READ: Mary C. Curtis Writes About Being Black and Catholic in the Time of Pope Francis

By Kenrya Rankin Sep 23, 2015

In an essay for NPR’s Code Switch, writer Mary C. Curtis shares her evolving view of the Catholic Church as the Argentine-born Pope Francis tours the United States. Curtis deftly examines her personal struggles in marrying her black and Catholic selves, while exploring black people’s complicated history with the church, dating back to the times when Jesuits owned slaves and Africans who were imported through New Orleans were legally required to be baptized in the faith.

She writes of the pope:

Every time Pope Francis washes the feet of prisoners, embraces an orphan, speaks of social justice and “the least of these,” it reflects the Catholic Church as I would like it to be, the church of the Scriptures. Pope Francis has not altered doctrine or dogma; yet words and deeds have their own kind of power. His U.S. itinerary includes stops at a Harlem school and a Philadelphia correctional facility. It’s a visit that may bring me closer to a faith that has not always been so welcoming to black Catholics like me. …

When you are baptized with the name your late grandmother carried, Mary Cecelia, Catholic is with you before you learn the rosary or make your first Communion. But being black and Catholic—something I never thought much about in my early years—means inheriting a complicated legacy.

Curtis also discusses how segregation and racism in the church impacted her family:

I also remember how segregation marred Catholic schools, and what that meant to my family in the 1950s and 1960s. My oldest brother passed rigorous entrance exams for Catholic high schools in Baltimore with flying colors. But he never got to attend; priests and school administrators explained that had my brother been white and non-Catholic, he would’ve been accepted. …

Just a few years later, things had changed…somewhat. When I graduated from an all-black grade school, taught by the Oblate Sisters of Providence, a black order of nuns founded in Baltimore in 1829 to teach children who looked like me, I passed those tests, just as my brother had, and was allowed to enter an all-girls Catholic high school where I was in a definite minority. …

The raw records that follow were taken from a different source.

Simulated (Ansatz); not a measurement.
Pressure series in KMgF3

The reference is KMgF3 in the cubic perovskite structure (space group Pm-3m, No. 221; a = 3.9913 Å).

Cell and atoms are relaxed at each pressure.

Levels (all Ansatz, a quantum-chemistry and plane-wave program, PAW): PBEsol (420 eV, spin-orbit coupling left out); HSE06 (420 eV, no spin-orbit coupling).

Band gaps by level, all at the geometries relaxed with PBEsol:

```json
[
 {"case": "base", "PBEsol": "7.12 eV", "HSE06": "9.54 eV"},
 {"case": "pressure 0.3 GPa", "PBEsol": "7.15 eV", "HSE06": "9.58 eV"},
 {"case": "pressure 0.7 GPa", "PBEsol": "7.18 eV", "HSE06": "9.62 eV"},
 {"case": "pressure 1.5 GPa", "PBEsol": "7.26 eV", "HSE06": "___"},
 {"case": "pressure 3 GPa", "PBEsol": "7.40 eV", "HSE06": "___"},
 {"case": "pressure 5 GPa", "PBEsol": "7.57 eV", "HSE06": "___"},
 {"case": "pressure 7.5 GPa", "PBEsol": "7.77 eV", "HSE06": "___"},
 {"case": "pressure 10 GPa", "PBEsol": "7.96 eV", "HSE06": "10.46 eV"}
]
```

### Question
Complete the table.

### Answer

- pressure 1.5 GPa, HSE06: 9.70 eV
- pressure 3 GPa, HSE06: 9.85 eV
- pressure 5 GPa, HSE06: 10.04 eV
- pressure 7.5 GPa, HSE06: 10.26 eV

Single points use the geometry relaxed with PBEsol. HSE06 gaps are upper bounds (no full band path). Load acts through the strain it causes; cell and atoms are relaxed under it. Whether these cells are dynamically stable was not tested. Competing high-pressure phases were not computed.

The day I registered for classes, the nun in charge looked at my face, and pulled my mom and me aside halfway through the process. It never occurred to her that the Mary Cecelia whose test scores put her in honors courses could look like me. She explained that while I qualified for gifted classes, I might want to start in a lower group until I could handle more advanced work. After exchanging looks, my mother and I assured her I would be fine. That nun, who later would become my honors algebra teacher, remained bewildered by my success. “Are other people in your family smart?” she’d ask me.